Exchange does have single instance storage within a database, however its effectiveness is diminished as the number of databases in
an organization increases. My experience with production data is to expect 3-10% savings with deduplication (with the vast majority hovering at 4-5%), which generally means don't do it.
Everything "depends". What are your users like, how much mail do they send/receive a day (change rate), what are they sending? (large attachments?)
The way ESE (jet) places items into the database and later defragments those pages means that a 1MB attachment in 2 databases may not deduplicate very much at all.
Exchange 2010 is a different beast (no single instance storage and page zeroing on by default). Worst case if you run it daily, you should be able to recover your change rate, and after more definite testing with RTM bits, we may see more. Expect guidance for Exchange 2010 soon.
All the customer data we have seen alignes with what Rob has said. In a 2003/2007 environment we don't see over 10%. With that type of return it really doesn't buy you anything.
As far as Exchange 2010 is concerned, Andrew is correct there is no more SIS, there are also some additional features that may possibly result in better numbers dedupe which may provide a much better return.
Has anyone here tested ASIS behavior on "majority whitespace" edb files?
Our scenario: two years ago we were doing zero spam filtering (well, technically we tag+forwarded all spam, which was only 50% or so effective). Today we are rejecting 88% of all incoming messages. Our 4TB .edb files only produce about 750GB worth of backup data. Our assumption is that the discrepancy is mostly wasted space as customers receive and retain much fewer mail (we remove unchanged objects on a specific policy that varies from group to group, point being is no one can retain their mail in their primary inbox forever).
Could netapp deduplication reduce our storage allocation closer to actual utilization?
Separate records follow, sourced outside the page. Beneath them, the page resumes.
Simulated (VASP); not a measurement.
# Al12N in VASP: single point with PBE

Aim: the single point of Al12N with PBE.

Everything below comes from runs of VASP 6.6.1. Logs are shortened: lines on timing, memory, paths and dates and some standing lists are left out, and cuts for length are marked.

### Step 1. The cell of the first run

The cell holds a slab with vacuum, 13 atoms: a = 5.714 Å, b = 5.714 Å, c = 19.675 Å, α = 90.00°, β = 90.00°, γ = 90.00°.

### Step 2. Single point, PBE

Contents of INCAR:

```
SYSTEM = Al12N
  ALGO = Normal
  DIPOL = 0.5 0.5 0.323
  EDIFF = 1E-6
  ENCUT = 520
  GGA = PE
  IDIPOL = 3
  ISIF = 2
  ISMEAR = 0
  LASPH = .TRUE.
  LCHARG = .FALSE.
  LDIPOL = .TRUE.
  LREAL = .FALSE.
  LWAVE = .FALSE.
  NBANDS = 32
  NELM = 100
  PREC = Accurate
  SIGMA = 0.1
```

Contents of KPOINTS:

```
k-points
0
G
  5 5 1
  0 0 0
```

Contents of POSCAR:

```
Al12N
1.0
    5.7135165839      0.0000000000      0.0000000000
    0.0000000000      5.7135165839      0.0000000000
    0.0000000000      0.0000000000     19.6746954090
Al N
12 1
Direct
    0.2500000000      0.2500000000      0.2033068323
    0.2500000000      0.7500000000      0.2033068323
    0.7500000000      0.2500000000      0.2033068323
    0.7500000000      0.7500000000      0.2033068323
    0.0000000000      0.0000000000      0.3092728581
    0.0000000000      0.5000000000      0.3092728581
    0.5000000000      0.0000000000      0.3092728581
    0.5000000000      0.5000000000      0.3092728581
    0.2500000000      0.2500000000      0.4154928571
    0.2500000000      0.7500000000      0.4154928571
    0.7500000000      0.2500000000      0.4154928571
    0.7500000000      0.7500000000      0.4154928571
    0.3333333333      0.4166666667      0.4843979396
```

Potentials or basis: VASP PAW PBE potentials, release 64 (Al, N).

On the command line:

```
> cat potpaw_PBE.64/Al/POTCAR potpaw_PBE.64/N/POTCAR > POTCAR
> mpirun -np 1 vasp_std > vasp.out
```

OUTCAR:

This is a challenging question to answer as typically people defragment the Exchange environment (from within Exchange) resulting in the data being spread across the edb file, or so I am told. So it would be hard to judge how much whitespace there would be within the file that could be deduped. As previously said the savings we have see are around the 10-12% mark, but there is about a 5-7% metadata overhead so the net savings could be below 10% (assuming metadata isn't included in the initial percentage). What you could try is getting help from a friendly local SE or Partner and get Flexclone, if you Flexclone the volume and run dedupe on this clone you should see the actual saving you would see on the real volume. Once the test is done you could trash the Flexclone without effecting the primary data. This would of course take resources to run so worth doing during a nice quiet time.
Something else to consider is what would dedupe give you? It may well be the the number of spindles you have are there to deliver the IO requirements of Exchange, so freeing up space couldn't be used by another application, but you could of course use the free space for Snapshots.